Under these assumptions, we can automatically formalize every sequence. We propose to generate a specification for every sequence such that it evaluates to true if the correct method call/return with the specific parameters is invoked in the correct order. Applying these semantics to the running example we can generate the branching-time logic specification shown in Listing 1.2.

figure b

However, this specification does not generate a witness – a proof that the specified path exists in the state space. Thus, we propose to translate every specification into an acceptor automaton [26]. A witness can then be calculated by constructing a specification such that it evaluates to true if there is globally no path to the final valuation of the acceptor. The model checker then computes a counterexample providing a path such that the sequence is fulfilled which can be used during a safety assessment in order to argue about the feasibility of the formal model.

3.6 Phase F: System Testing

The goal of the system testing phase is to ensure that the formal implementation is tested for compliance. To do so, we utilize the safety requirements defined in the SRS. Safety requirements typically state unwanted hazardous behavior or states of system components or the whole system. With the help of the described architecture these requirements can be translated into temporal logic specifications. Further, state-of-the-art model checkers can be used to evaluate these specifications and objectify the assessment.

We use PZB8 to demonstrate the manual extraction of a safety specification from the running example. PZB8 states that a magnet transit triggers different safety relevant action, e.g. an emergency stop of the train. Thus, an overrun shall not be missed. Utilizing the architecture defined in phase B the following linear time logic formula was developed:

$$\begin{aligned} \begin{aligned} G (&(iP_{call} = true \wedge iP_{freq} = 2000) \Rightarrow \\&(mT_{call} = true \wedge mT_{freq} = 2000 \wedge mT_{return} = true)) \text { .} \end{aligned} \end{aligned}$$
(9)

With respect to the formal architecture depicted in Listing 1.1 the formula can be translated into the specific formal language as follows:

Afterwards, a state-of-the-art model checker computes whether the specification holds or not. If so, the formalization of the requirements is correct. If not, the model checker generates a counterexample indicating where an error is stated. Then, the modeler has to manually locate the error and conclude different solutions. The manual translation of state requirements can be erroneous which has to be resolved. If the formal behavior is correct, the UML model can be faulty. Further, the SRS can be under specified or erroneous. Thus, the proposed approach can either be used to validate if a formal model violates the SRS, the UML model is not consistent or if the SRS is erroneous.

figure c

3.7 Phase G: Acceptance Testing

Acceptance testing aims to validate if the system meets its user requirements. Cimperman defines user acceptance tests as the validation if the system works for the user [10].

In phase A user requirements have been identified and have been modeled in UML as use cases. In order to objectify the test a use case is refined with multiple sequences. This is necessary, because a use case does not specify behavior in terms of the architecture. Using sequences refines a use case with the underlying architecture. Thus, we can use the same mechanism as described phase E (cf. Sect. 3.5) to verify the validity: acceptor automata. This eliminates a manual review of use cases.

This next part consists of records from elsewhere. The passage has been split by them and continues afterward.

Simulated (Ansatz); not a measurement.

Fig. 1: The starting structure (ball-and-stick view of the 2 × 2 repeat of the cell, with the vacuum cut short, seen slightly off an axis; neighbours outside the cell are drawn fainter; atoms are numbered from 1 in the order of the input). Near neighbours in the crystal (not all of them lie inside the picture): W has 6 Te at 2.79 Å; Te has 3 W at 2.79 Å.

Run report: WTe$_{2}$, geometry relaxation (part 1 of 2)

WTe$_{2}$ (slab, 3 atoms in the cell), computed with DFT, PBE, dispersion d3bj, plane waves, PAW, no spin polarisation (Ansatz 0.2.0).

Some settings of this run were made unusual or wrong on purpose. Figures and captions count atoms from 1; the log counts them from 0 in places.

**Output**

4 Using the V-Model to Formalize the PZB

We demonstrate the proposed approach on a real world example from the railways domain: the “Punktförmige Zugbeeinflussung". The PZB is a train protection system which uses three different kind of trackside and onboard magnets to detect speed limitations and signals in order to ensure the safety of the train with automatically breaking actions if speed limits or signals are ignored. The German Federal Railway Authority issued a SRS with over 770 text fragments. These fragments were indexed, inter-linked and categorized resulting in over 500 functional requirements. A domain expert identified 18 use cases from four user requirements refined through 13 sequence diagrams.

An UML model with ten components, 19 ports and eleven interfaces has been derived from 45 glossary and 35 architecture requirements. Further, we identified 62 methods with 17 parameters where 32 were non-void from 129 property requirements. 23 sequences have been exemplary derived from 38 communication requirements.

We developed elaborate tool support integrated in the verification environment VECS [17]. We generated a formal skeleton in SAML [18] with 29 formal components with 226 different formulae. 73 state requirements have been formalized into 76 state variables and 164 transition rules. Further we added 129 components, 228 formulae for readability purposes. In order to test the behavior of single formal units, a variety of individual tests have been developed.

Further, 23 acceptor automata have been generated with 23 state variables and 1037 update rules. Using the IC3 approach [28] of NuXMV [6] a variety of errors have been found. Typical errors found were incorrect value assignments across different components. With the proposed approach these mistakes have been found systematically. At the end of the integration testing phase, each acceptor automaton provided a witness for its corresponding sequence. These witnesses were used to demonstrate feasibility of the formal model and as a proof for the correctness of the process method.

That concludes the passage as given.